I think this is the craziest sewing binge I’ve ever been on. I’ve always been a jeans kind of gal, but now I’m all about dresses! I found this Coco pattern accidentally at Tilly and the Buttons and didn’t I just have to drop everything and sew this up! Yeah, I grew up in the 60’s and it’s like coming home! While I really enjoyed my first/test version blogged here. It was too big through the shoulders and back. That dress was just so dang comfortable and cute that I wanted to get the fit corrected right now. I took measurements across front chest and same area in back. I found the easiest way to do this is to stick a pencil or ruler high up under each arm and then have someone else measure between these points. I matched that measurement to the narrowest part of the armscye on the pattern. This turned out to be the smallest size – size 1, where I had used a size 3 throughout for my initial version. My new draft used size 1 to the narrow section and then graded out to 3 by the armsyce/side seam junction.
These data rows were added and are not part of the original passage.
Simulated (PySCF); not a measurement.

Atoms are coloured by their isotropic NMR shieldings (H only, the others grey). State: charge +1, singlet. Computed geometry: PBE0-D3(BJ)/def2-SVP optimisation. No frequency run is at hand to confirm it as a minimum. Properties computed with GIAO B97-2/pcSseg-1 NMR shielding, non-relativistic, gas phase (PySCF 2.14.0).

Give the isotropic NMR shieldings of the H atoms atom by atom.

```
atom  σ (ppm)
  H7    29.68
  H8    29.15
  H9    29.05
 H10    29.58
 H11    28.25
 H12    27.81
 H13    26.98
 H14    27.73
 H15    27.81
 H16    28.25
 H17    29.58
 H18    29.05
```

The knit was mutch stretchier than the 1st version and I still ended up taking in an additional 1/2″ from upper sleeve to just above the bust. It was an easy fix and I didn’t alter my new draft. I really liked how the A-line skirt ended up in soft folds. Oh, and the belt? That was a tutorial on Tilly’s site, so was the idea to just color block the top. My fabric was reversible stripe/polka dot – doesn’t get much easier than that!
I had this great Aztec kind of print, sweater knit, in deep shades of gold that would be perfect and after the ease of the lavender, I thought I could whip one up in no time…
Think again – if that had been the first knit I ever sewed with, it might have been my last. This was melt like butter knit – not a good thing going through the serger even with differential feed, I had also basted the seams before serging and still had problems. I would have just used my walking foot on the regular machine, but the cut edge was shedding as sweater knits will do. In retrospect, I should have used a light weight interfacing on the seam edge. It did stretch and that combined with the A-line skirt made the stripes a little crooked. Since the stripes were so dominant, I opted for an uneven hemline and preserved the pattern stripe at the hem edge.
I cut the sleeve on the lengthwise grain for the stripe effect, added a short cuff to the end of the sleeve and used a neckband as I’m not such a fan of the turn and stitch neckline.
I have a table that I share for drafting/cutting and then have to rearrange to use as my ironing center – it makes me want to cut out several things at once so I don’t have to go back and forth between setups as much. I really needed something easy to make up for all the trouble I had with the aztec version (even if it was worth it!)
I had another remnant piece of fleece in a very cool wine print, and what better for the Coco party than a dress covered in wine bottles!
I don’t know why, this version just makes me want to giggle! That’s poly/rayon/spandex ponte knit for the sleeves – all fleece would have been too hot and too much print.
I did have fit issues with the sleeve – when I altered the armhole, I enlarged the sleeve mostly at the base of the cap, when what I should have done was raise the height of the cap. There are are wrinkles along the sleeve that tells that tale and I will be sure to correct that when I start working on the tops. I made the provided funnel collar, but just stitched down a single layer so I could fold up the collar in multiple ways – fleece is awesome like that. There is one pocket that is drafted to be deeper than the one provided. I do have some stress wrinkles in the back; as I move closer to a woven fabric, the need for bust darts also increases.
Here is my favorite! I have had this fabric in my stash for like 18 months, just waiting for it’s perfect pattern mate…It’s a poly/spandex blend – but it has very little stretch – it really acts like a woven. It’s a beautiful shade of blue-grey with black flocked dots. This version was the funnel neck, 3/4 sleeve with cuff and reminds me of a Jackie O dress – except shorter 😀
This one was in definite need of bust darts, but I settled for a horizontal dart in the back – the pattern makes it barely visible and I know I will be getting a lot of wear out of this one!
So here they all are – my Coco girls!